I visited the ancient city of Oualata in October 2018, and am sharing my experience (and updated information), as it was problematic for me to find current information for my own trip.

Quick facts/questions:

Travel: Nouakchott-Nema-Oualata
Mode of transport: Public bus (Nour Voyages): 1,100 MRU (30 USD/26 EUR)
Duration: 23 hours (19 hours to Nema, 4 hours to Oualata)
Fiches needed: 5
Wait at police station in Nema: Yes (2 hours going; less than 5 mins return)
Felt safe: Yes
Worth visiting: YES!

In short summary, Oualata is an incredible town with special charm. Words and pictures do not do it justice. The highlight for me actually took place as I was leaving the town on my last day: sunrise, just beyond the town limits, and seeing the Berbers herding countless camel, goats, and cows all across the countryside. Truly one of the most amazing things I have ever seen.

I don't know if it's true, but I was informed that you can practically count on two hands how many foreign visitors the town receives annually. (I was told I was the first visitor this year.) The long distance coupled with the presumed threat of terrorist activity lurking not too far away makes it seem like a daring trip only for the most adventurous among us. I personally felt perfectly say, but will note that I'm African American.

I ended up spending just a day and a half in the town, which was enough. But if you take public transportation like me, maybe you want to give yourself another day or two just to recover and mentally prepare for the trip back. You can walk practically the entire town in a few hours. I even hiked up the hills on which the town sits and still had time to kill. There is an incredible footprint of what clearly used to be a large lake (now dwindled dramatically), over which you can cross to the "other side" of town. I was able to see the camel and cow herders leading their animals to the remnants of the lake for water and relaxation, which was quite an amazing sight.
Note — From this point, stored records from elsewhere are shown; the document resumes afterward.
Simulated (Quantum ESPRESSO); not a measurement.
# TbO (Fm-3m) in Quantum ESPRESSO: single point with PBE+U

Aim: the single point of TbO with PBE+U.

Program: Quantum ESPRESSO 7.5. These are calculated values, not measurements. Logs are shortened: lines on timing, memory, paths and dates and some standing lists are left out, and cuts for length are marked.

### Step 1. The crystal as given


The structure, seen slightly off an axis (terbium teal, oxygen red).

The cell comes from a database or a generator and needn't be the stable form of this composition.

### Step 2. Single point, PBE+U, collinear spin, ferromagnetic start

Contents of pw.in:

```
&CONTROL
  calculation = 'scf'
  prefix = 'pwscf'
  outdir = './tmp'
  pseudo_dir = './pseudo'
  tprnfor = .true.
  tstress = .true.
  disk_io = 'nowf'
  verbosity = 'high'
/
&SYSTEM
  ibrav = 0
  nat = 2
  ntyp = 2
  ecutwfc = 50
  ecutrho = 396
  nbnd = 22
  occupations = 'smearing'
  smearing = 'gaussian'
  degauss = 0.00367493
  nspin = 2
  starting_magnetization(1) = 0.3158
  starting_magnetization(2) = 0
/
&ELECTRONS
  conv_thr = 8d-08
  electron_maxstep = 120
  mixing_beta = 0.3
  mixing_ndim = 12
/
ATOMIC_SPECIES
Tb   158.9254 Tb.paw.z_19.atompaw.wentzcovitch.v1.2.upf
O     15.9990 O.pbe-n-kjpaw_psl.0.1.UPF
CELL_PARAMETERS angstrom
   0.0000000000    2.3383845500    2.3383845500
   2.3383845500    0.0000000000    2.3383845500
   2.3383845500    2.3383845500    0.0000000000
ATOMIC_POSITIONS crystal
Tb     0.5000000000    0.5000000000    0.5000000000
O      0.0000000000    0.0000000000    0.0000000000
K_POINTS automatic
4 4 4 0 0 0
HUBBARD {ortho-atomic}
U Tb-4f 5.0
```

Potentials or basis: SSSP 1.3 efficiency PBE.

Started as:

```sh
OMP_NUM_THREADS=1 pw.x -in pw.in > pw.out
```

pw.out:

Apparently the 2018 rain season was quite brutal and knocked many houses down, which you can still see. The mosaics in the doorways are indeed incredible and colorful, though it is important to note that most of the houses do *not* have them. Still, there are plenty to be seen. Although hot (about 108°F/42°C), it was incredibly windy and sandy. I wore shorts, and my legs were covered in sand after just an hour of walking. I'd recommend wearing pants and a turban/veil to protect your skin and eyes.

The Logistics

I booked a ticket with Nour Voyages (Carrefour Touré, Nouakchott) for 1,100 MRU the day before I set out to depart. The bus left promptly at 8 am, and made several other subsequent stops in less than an hour where the bus quickly filled to capacity. There was no AC on the bus, but it actually wasn't bad not having it. The trip was much longer than I anticipated, clocking in at 19 hours. In my opinion, stops were too frequent: we would stop for prayer, drive 30 minutes; stop for food, drive 30 minutes; stop for bathroom, drive 2 hours, then repeat. I feel like these could have been consolidated into longer breaks to save on time. One of the craziest things is that the buses were actually overcrowded and people had to stand up/sit in the aisles, despite having a paid for a seat. I was the only non-West African on the bus, and after making my presence known through my accented French, the bus "staff" - a coterie of guys who take turns driving and cleaning the bus - looked after me, always made sure I was comfortable, and food and water, which was greatly appreciated.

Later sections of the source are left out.